IBM Support

RTEMS reporting high CPU

Technical Blog Post


Abstract

RTEMS reporting high CPU

Body

image

RTEMS reporting high CPU


RTEMS using high levels of CPU which then results in the RTEMS crashing.  

The first step is review the logs and to see if there were any messages that could explain the issue.

In the <temsname>_ms_nnnnnnnn-0x.log was seen a line:


56D699F0.0000-2F0:kdepenq.c,124,"KDEP_Enqueue") (6019:1918) receive limit (8192) reached: 0.0.0.75

This is normally an indication that there are too many agents connected to an RTEMS, or that an agent is trying to send too much data back to a TEMS.
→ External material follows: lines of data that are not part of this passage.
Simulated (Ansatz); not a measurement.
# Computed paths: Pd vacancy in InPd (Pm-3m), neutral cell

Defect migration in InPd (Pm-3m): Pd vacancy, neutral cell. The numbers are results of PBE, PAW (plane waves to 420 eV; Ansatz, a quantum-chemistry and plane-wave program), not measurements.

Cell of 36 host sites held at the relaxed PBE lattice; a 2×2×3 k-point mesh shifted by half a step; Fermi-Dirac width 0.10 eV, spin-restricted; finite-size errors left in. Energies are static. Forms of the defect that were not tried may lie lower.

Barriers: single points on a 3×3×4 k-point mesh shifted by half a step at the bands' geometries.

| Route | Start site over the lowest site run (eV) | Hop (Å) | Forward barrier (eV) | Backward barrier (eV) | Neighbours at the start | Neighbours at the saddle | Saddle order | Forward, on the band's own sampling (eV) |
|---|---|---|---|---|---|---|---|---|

The value of this can be tuned as the default maximum size of data that an Agent will attempt to return in one RPC request is 4096 KB.

 
If the size exceeds this limit, the error KDE1_STC_RXLIMITEXCEEDED should be seen

A limit can be set to avoid possible memory overruns for an unusually large RPC request.

If the limit leads to problems processing requests,
consider increasing the limit by adding or editing the KDCFC_RXLIMIT value in the
%CANDLE_HOME%\CMS\KBBENV file (on Windows) or <InstallDirectory>/config/kbbenv.ini file (on UNIX/Linux).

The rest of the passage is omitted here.